The child had a day off from school (Rosh Hashanah) so we decided to get haircuts. Being an adventurous person (who is also cheap and doesn’t plan ahead for these things) we went to the Hair Cuttery. I always just go with whoever is free.

I usually get a decent cut there, but it does vary (in my personal experience) based on the cultural background of the stylist. The Latinas can’t believe that I actually want shorter hair than I already have and try to take as little off as possible. The Asian ladies do their level best to make my hair as straight as theirs with much goop, combing, and prominent bangs. I’ve had good luck with the West Africans, but they are few and far between. The Caucasians I’ve run across are usually young, inexperienced, and tentative.

This time, we got Bibi.

Bibi was a big, bustling, take-charge woman with a vaguely Eastern European accent. Bibi was in a hurry. Old ladies kept coming in and she’d run after them, greeting them brusquely, and then telling them to “come back in 10 minutes! I’ll be free then!” I had the distinct impression that Bibi never let an opportunity for making a buck get past her.

I put the child in the chair first.

“What do you want?” she asked me.

“Short,” I said.

“You want it to cover the ears?”

“No,” I said, thinking back to her last adorable haircut. “Short. Like a pixie cut.”

She grunted and starting cutting.

…and kept cutting….

…cutting and cutting and cutting….

By the time I could see what she was doing, it was too late to stop her. The child kept a impassive face through the entire haircut and, when it was done, focused on her iPod while I got my hair cut.

Mine turned out OK… a bit more “retro 80’s” than I would have liked, but nothing that won’t grow out quickly.

Bibi stopped three times during my haircut to greet other potential customers. “Just 10 minutes!” she shouted…

…while cutting….

I was lucky I didn’t lose an ear.

We paid and left. When we got outside, the child said, “It’s too short.”

Yeah. It was pretty short.

(I gooped it up with hair gel to try to make it spiky. It didn’t come out quite as I had imagined.)

“I look like a boy,” she said.

Yeah. She looked like a boy. “I’m sorry baby…. I wish I could do something. It’ll grow out soon.”

There were no tears, no shouting, no fits. Just a sad reporting of the facts.

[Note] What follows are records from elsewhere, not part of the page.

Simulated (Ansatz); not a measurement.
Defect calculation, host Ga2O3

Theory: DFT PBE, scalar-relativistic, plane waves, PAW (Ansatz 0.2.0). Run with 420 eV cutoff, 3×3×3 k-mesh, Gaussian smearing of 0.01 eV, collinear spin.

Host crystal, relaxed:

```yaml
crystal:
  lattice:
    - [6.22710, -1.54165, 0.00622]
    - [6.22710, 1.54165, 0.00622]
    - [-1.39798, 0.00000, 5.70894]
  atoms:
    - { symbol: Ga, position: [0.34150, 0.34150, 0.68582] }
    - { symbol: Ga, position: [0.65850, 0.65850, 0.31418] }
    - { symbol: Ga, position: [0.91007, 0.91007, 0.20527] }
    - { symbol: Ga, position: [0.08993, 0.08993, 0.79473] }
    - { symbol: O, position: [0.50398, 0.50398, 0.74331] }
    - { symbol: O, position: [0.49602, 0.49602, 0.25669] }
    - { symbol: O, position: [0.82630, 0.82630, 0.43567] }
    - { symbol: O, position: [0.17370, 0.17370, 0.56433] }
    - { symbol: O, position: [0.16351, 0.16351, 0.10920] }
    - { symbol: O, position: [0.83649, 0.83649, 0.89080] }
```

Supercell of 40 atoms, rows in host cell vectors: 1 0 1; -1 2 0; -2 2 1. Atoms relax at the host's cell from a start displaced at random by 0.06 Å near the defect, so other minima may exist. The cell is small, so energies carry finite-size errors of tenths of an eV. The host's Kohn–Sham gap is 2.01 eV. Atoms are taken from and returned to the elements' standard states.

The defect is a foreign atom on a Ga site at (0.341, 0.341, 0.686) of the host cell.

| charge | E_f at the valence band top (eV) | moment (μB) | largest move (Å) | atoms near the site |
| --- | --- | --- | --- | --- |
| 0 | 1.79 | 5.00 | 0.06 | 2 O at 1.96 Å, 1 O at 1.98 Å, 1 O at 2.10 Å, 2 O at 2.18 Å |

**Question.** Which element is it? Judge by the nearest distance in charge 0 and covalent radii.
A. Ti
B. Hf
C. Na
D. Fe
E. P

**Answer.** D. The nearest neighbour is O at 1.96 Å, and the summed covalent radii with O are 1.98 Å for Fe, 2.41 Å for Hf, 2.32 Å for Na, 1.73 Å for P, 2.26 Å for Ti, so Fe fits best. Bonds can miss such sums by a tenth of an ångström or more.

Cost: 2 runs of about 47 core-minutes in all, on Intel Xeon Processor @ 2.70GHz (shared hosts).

“My friends will say I look like a boy.”

I thought about her friends. Yeah. They would. I dreaded sending her to school the next day.

I gave her a pretty pink lace hairband and drove her to school instead of making her face the bus. A teacher was walking into the school at the same time she got out of the car. “Hi sweetie,” she said. “What a cute haircut!”

My hopes went up for the day. “See you at the bus stop this afternoon!” I shouted to the child. She waved back at me, hunched up her book bag, and stalked into the school like St. George walking toward the dragon’s cave.

At the end of the day, she bounced happily off the school bus as usual. “I had a great day, Mom!” she said and then went on to list a bunch of things that she had done that had nothing to do with her hair. Then it came….

“My friends said my new haircut made me look like a boy.”

“Yeah,” I said. “Kids are like that. It looks really cute, though.”

“That’s what all the grown-ups said,” she went on. “All of the grown-ups liked my haircut and all the kids hated it…. Except my friend who said she didn’t like it at first but then said she did like it.” We walked in silence for minute, the dog snuffling in some low bushes for a chipmunk he had rousted earlier. “She’s a good friend,” Cici said at last.

That was the last I heard about the haircut.